Farmers to lose 40% of land in non-town planning areas under Gujarat's common construction rules: Note

By Our Representative
The Gujarat government’s recent move to put into force Common Gujarat Development Control Regulation (GDCR) is all set to go controversial. If till now each city or urban area in the state had its own GDCR, the view has gone strong that, while normally anyone would welcome planned approach to development in the state, the state’s policy makers have chosen ad-hocism while coming up with Common GDCR.
Well-known civil rights activist Krishakant of the top environmental group Paryavaran Suraksha Samiti, Vadodara, who has circulated a note containing the type of objections that should be raised to Common GDCR, has said, already there are “a plethora of amendments being effected” to it, underlining, “This suggests that the government’s interest is not in the planning of spaces but the real estate value and advantage to their near ones.”

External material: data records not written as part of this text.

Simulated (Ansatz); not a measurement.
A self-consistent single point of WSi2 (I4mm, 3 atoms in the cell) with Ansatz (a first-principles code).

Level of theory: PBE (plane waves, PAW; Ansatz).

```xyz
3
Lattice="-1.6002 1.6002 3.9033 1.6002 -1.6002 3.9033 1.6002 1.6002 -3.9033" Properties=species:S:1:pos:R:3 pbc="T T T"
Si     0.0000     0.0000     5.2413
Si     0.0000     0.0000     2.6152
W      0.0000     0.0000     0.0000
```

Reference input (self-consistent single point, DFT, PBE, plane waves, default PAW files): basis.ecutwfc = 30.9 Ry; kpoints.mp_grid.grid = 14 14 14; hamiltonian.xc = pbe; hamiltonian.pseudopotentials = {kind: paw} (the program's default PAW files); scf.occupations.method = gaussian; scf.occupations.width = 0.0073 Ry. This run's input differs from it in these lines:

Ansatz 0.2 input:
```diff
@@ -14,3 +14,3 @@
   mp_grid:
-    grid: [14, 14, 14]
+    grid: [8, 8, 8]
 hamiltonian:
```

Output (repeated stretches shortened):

Pointing out that the Gujarat government “needs to be challenged on the way they are handling the urban spaces”, as the new Common GDCR intends to “interfere in rural areas too in a manner that can lead to chaotic development”, the note he has circulated wants objections to the Common GDCR should be sent the Principal Secretary, Urban Development Department, Government of Gujarat by May 25, 2018, as demanded by the government.
The note particularly raises objections to the Rule No 8.9.6 on Page 129, which talks of “contribution of land for any development in non-town-planning (TP) areas”.
Here, it says, there is a provision that “the competent authority shall enforce owners/applicants for any development in conformation with zoning or use, where the TP scheme is not declared except agriculture zone use and gamtal (village common land), competent authority … category shall enforce owners/applicant to contribute the land admeasuring up to 40% of land in … for providing roads, public purpose and multipurpose activities”.
The note says, “These Common GDCR rules are following Gujarat Town Planning and Urban Development Act 1976. In this original Act there is no provision of contribution of land by the owners/applicant of land in non-TP areas. Yet, after 42 Years of the Act how this contribution of 40% land provision is made in published Common GDCR?”
The note alleges, “The provision shall result in a big monetary loss, because no compensation would be paid to the original farmers who possess the land near to urban areas and such provision shall be not in accordance with the natural principles of justice.”
It adds, “By incorporating such provision, the government has avoided the procedure of acquisition of land and avoided payment of compensation to the farmers. This is an absolute case of violation of Articles 226 and 227 of the Constitution of India.”
The note further says, in cases where there is new tenure land, and the farmer has already paid premium to the government for change of use of land, he or she would have part with 40% of such land as contribution, “which will result in a big monitory loss to farmers.”
According to the note, “When a farmer applies for non-agricultural (NA) permission, he or she has to pay a big amount as conversion tax and other charges as scrutiny fee and development charges for taking permission from the authority.” Even here the authority would “enforce the famer to contribute 40% of such land … for the public purpose.”
“Moreover”, the note asserts, “This 40% land would be taken from each Serial No as and when required. It means, the land taken will be in fragments and will not serve the purpose of providing public amenity in a proper way.”
“So such contributed land shall not serve the very purpose for providing roads and public purpose and multipurpose activities, mentioned in this rule”, the note says, adding, “Even rule No 8.9.6 (2), (3) and (4) are absolutely hypothetical and such planning shall not be possible.”
“Thus, this provision is against the natural principle of justice, bad in law and hence should be removed from the Common GDCR”, it says.